Achieving concentration is a kind of training process. You learn some things in life theoretically and some by doing them. Achieving concentration belongs more to the second kind.
When you sit to meditate, you quickly become aware of your endless mental activity, of your thoughts, emotions and physical sensation arising and passing spontaneously. Mostly you find yourself carried away by them, seemingly experiencing situations that have no real existence, such as what was, what will be, what should be and so on.
Sometimes this may constitute your entire meditation. It is anyway not under your control. However, at some point you may awaken from your dream to notice you have been thinking. At the same moment, you may notice a bird, a flower, your breath, things that are really there at the moment.
This is a moment of enlightenment, of awakeness. If you notice it, the quality of this moment is remembered slightly. Each time this coming back to reality occurs, it become slightly deeper, purer, more stable and more likely to occur again.

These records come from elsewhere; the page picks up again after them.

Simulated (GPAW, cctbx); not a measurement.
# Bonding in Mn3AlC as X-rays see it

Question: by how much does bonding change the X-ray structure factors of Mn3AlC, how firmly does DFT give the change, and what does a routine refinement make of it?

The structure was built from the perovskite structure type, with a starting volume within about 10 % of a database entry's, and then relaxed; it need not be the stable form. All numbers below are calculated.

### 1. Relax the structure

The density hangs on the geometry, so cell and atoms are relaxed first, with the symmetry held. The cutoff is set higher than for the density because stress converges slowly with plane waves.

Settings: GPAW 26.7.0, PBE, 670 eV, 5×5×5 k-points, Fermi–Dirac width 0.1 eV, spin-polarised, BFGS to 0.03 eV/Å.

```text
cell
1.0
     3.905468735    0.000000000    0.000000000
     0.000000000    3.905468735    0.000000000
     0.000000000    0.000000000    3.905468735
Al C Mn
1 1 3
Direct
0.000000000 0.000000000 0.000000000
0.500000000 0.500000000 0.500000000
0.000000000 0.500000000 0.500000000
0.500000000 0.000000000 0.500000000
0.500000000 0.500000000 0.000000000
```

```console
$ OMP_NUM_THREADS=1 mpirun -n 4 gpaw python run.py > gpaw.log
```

So to achieve deep concentration, access these moments as often as possible. It is important to remember there is nothing you can do to cause them to occur. But you may become ever more familiar with them over time.
This is meditative training.
Most people need a teacher to kick-start the process by pointing out reality until it becomes familiar. I recommend you to:
- Find yourself a teacher.
- Make yourself some quiet time every day, so that meditation is more likely to occur
- Spend time with like-minded friends who can support you on the way.
Enjoy the experience, whatever happens.